Last month Canadian real estate prices continued their path to a lighter future. Canadian Real Estate Association (CREA) data shows the price of a composite benchmark (typical) home fell in July. It marked half a year of slowing annual growth, as rate cuts fail to rejuvenate demand for homes at current prices. Home prices have also set lower and lower peaks, often a bearish sign indicating fewer buyers are willing to pay previously lofty levels.
Canadian Real Estate Prices Are Printing Lower Annual Peaks
The price of a typical home across Canada.
Source: CREA; Better Dwelling.
Canadian real estate prices slipped lower last month. The price of a benchmark, or typical, home fell 0.8% (-$5,800) to $724,800 in July. It’s now 3.9% (-$29,100) lower than the same month last year. Not exactly in a downward spiral, with prices at a similar level to three years ago. It may appear boring, but the seasonal peaks are beginning to form an interesting sign.
Typically prices peaking at lower and lower highs is a sign of exhausted demand. Fewer qualified buyers are jumping into the market as prices approach the previously failed peak. For the benchmark, this is the third peak—an all-time high, with the two following peaks getting lower each time. This often indicates the pool of buyers who believe prices should be higher, is shrinking, typically marking the end of a period of exuberance.
Canadian Real Estate Returns To Negative Growth
The 12-month change in the benchmark price of a home across Canada.
Source: CREA; Better Dwelling.
Home prices are in a downward trend, with few reasons to see anything change in the next few reports. Annual growth has slowed for six consecutive months, with July coming in at the lowest rate since June 2023. Not all that long ago, but a return to negative growth with soft demand is a less-than-ideal setup.

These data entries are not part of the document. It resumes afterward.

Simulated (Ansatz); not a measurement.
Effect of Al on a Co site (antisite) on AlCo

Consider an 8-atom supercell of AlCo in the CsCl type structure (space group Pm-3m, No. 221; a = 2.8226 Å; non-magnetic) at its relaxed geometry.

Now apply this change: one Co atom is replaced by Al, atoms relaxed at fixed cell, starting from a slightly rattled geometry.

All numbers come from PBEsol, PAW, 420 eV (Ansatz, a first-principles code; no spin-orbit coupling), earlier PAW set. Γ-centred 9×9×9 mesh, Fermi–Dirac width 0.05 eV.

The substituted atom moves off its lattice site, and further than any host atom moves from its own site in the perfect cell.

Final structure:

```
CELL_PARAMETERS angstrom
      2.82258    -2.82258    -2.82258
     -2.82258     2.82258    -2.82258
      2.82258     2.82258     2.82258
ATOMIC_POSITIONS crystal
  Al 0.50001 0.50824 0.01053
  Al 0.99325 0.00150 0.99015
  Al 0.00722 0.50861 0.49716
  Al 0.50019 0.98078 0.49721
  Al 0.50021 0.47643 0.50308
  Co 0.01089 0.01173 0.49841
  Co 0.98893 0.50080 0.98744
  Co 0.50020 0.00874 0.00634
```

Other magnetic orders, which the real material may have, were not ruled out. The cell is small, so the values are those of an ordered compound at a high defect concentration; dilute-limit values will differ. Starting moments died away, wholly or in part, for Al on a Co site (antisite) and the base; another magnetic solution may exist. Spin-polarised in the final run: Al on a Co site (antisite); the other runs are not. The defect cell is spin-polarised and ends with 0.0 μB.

The price of a home might be similar to 3-years ago, but prices have significantly declined since the all-time high. Last month’s benchmark was 14.9% (-$127,200) lower than the March 2022 record high. A pullback of this size is in correction territory, but not quite a crash. A few more months at this rate might be enough to push it into that region.
Canadian real estate prices continued to move lower last month, as widely expected. While prices have come down significantly, the surge they made still placed a typical home out of reach for most households. That might not change in the near term.
BMO recently warned that weak real estate demand will persist until rates fall much further. If demand remains weak, it will likely continue to apply downward pressure for the time being.
Dropping prices, mean fewer buyers, interest rate changes will have little effect. Buyers are now waiting for the bottom could be 6 months away could be 6 years from now.
As prices drop sellers will begin to panic and the drop could be rapid and considerable, back to 3 times earnings which was normal in the past instead of 10 times earnings. Sounds impossible, who knows. As for condos dropping prices increasing , fees and high repair assessments on older building may make them impossible to sell and totally worthless. Once large assessments on a few older condos start to show up. The market for older condos of any type may well dissapear.
The special assessment stories are getting out of hand. The bigger unit owners do this because maintenance is based on square footage, but special assessments are per-unit allocations.
Toronto condo, $40k to replace windows.
https://toronto.ctvnews.ca/mobile/toronto-condo-owner-facing-40-000-bill-for-new-windows-1.6998186
Toronto $30k to $40k per unit with 15 days to pay
https://www.cbc.ca/news/canada/toronto/condominum-toronto-owners-repairs-1.6323195
Ottawa $11k and one month for a leak.
https://www.cbc.ca/news/canada/ottawa/sudden-600k-assessment-stuns-1.7232581
Remember value and what people pay are completely different.
Is it a bad idea to pay this much if you have to stretch your budget? Maybe.
Your friends might be paying it though, and then you’re in a worse place if you ignore it.
It’s no go the picture palace, it’s no go the stadium,
It’s no go the country cot with a pot of pink geraniums,
“It’s no go the Government grants, it’s no go the elections,
Sit on your arse for fifty years and hang your hat on a pension.
It’s no go my honey love, it’s no go my poppet;
Work your hands from day to day, the winds will blow the profit.”
Louis MacNeice
Bafpipe Music
(1938)
BOC reduces rates twice. The US Fed does not, why? Most American mortgages are rate locked for 30 years, not so in Canada. Now with lots of fixed term mortgages coming due, CDIC, BOC and the Federal government is looking at lots of CDIC insured mortgages defaulting. They are worried stiff to put it mildly.
This doesn’t include all the real estate not being sold at all. Condos will probably be a real disaster. Taxes maintenance fees mortgages interior renovations etc Toronto isn’t Saudi Arabia No oil fields spewing out billions of dollars everyday Mostly low paying jobs with no future
By my count, 4 Toronto condo sales today were at a loss to the sellers, each with sale prices all at 2019 prices.
Trying not to revel in the pain of others, but also sick at the state of housing in this country and ready for the real estate market to burn so we have a chance to build some kind of real economy.
Rates need to be lowered to support housing
Rates need to be raised to support renters and Savers.
Canadians need an economy with real jobs.
A housing market kept from collapsing thru Government Intervention creates a select group of Rentier Welfare Bums.
It is over. Housing markets are in serious decline across Canada and investors have exited to go to the USA. Thanks for helping Canadian bank stocks go through the roof with your overspending. Only stooges overpay for condos and houses in Canada. New USA houses are 400K or less. See youtube, zillow and redfin.